Miami’s Leading CRE Voices on Solidifying the City’s Growth
This last year has been one hell of a ride for Miami real estate. Just look at Mast Capital.
In 2021, the firm bought a 292-townhome complex in Homestead for $51 million and within nine months had outperformed its five-year business plan. CEO Camilo Miguel Jr. had assumed rents would go up by $150 a month. Instead, they skyrocketed by $600, the chief executive said at Commercial Observer’s South Florida Forum, held virtually earlier this month.
Industry leaders, including Kushner’s Laurent Morali and Royal Palm Companies’ Dan Kodsi, gathered to discuss the challenges that arose from Miami’s recent boom at the forum, titled “The Magic Movement: Building Miami to Last.”
And it’s hard to believe that some of Miami’s hottest neighborhoods, such as Wynwood, barely existed a little over a decade ago.
“When my dad [Tony Goldman] stood on NW 2nd Avenue and 26th Street, nobody was walking down the street. You could roll a bowling ball down the middle of the street,” said Jessica Goldman Srebnick, co-chair of Goldman Properties. “He said this is going to become the center for the creative class.”
And it has. Wynwood — in part thanks to the mural exhibition launched by Tony Goldman — is now home to high-profile restaurants and companies.
As the Magic City grows, it’s still all about showmanship.
“We’re not trying to do what’s expected. We’re trying to shock with the offerings,” said Jay Philip Parker, Douglas Elliman’s Florida CEO. Miami continues to welcome one ultra-luxury branded condominium after another, such as Mast Capital’s Cipriani tower in Brickell or Gil Dezer’s Bentley building in Sunny Isles Beach. They don’t build them like that in New York.
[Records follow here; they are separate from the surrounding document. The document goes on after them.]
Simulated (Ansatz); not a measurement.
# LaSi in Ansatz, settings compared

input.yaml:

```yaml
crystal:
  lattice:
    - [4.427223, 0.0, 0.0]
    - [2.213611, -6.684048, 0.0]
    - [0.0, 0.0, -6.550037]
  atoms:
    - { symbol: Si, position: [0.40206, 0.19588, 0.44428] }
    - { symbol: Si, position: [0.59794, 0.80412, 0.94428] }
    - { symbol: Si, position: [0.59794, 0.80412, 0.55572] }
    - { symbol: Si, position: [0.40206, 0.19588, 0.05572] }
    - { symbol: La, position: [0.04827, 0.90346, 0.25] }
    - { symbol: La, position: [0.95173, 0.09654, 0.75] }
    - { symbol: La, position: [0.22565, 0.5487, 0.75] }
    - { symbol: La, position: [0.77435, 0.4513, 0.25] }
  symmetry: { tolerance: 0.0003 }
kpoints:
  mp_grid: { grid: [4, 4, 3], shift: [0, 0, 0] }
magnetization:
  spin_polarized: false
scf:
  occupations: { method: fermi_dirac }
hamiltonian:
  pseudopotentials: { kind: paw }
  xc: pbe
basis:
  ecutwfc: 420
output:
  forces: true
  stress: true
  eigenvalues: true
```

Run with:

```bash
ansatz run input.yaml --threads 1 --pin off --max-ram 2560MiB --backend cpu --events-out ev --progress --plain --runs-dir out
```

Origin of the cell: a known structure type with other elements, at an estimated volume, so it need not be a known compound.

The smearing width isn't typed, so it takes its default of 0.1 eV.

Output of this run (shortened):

There’s still a whole set of wealthy executives that Miami has yet to capture, according to Starwood (STWD) Property Trust President Jeff DiModica.
“The headlines are being driven by the CEOs that are moving here. But I don’t think we’re there yet with the vice presidents. It’s hard to get people to leave when they’re 25 to 40,” DiModica said. “The challenge for the next phase of growth is ‘are we going to be able to attract the vice president-level homebuyer, who wants to raise their family here?’”
Miami is still dealing with the aftermath of the CEO migration. With increased competition, deals are hard to find these days.
“Every developer in the country is now looking at Miami, driving up land prices,” said Jon Paul Pérez, president of the Related Group, Miami’s largest developer. Ronnie Levine — senior managing director at commercial lender Meridian Capital Group — agrees. “They’re looking wherever they can find land,” Levine said of his clients.
The lack of high-quality schools is another challenge for Miami.
Florida is notorious for having poor public schools. Now private institutions are fully occupied, without enough capacity for all the families who flocked to Miami. “The schools are a real issue,” said Cushman & Wakefield office leasing broker Brian Gale. “Not everybody wants to send their kids to public schools.”
Avenues, the New York private school whose annual tuition costs upwards of $60,000, remains the great hope. The school is building a campus in Miami with plans to open in the coming years. The institution was the event’s buzzword, named dropped at least five times by developer Don Peebles and others, according to this reporter’s count.
Rickelle Williams, the economic development director of the Miami Beach government, however, would like you to know that the municipality is investing in its public schools with additional programs and services.
Perhaps the biggest takeaway from the event was to never count out Miami.
“Are there challenges ahead? For sure. We’re hopeful that we can work with the right governing body to build the infrastructure that not only Miami — but all of Florida — needs,” said Erik Rutter, co-founder of Carpe Real Estate, which developed the popular Oasis mixed-use complex in Wynwood.
“Miami is a baby of a city. [It] has now the opportunity to be the first 21st-century city in the United States of America and allow its infrastructure to be tech-enabled,” Rutter said.
Also on the panels were Aaron Kurlansky, principal of Sheridan Capital, Brett Mufson, president of Fontainebleau Development, Justin Oates, senior vice president at Cain International, as well as moderators Jennifer Recine, partner at Kasowitz Benson Torres, and Meyer Mintz, partner at Berdon.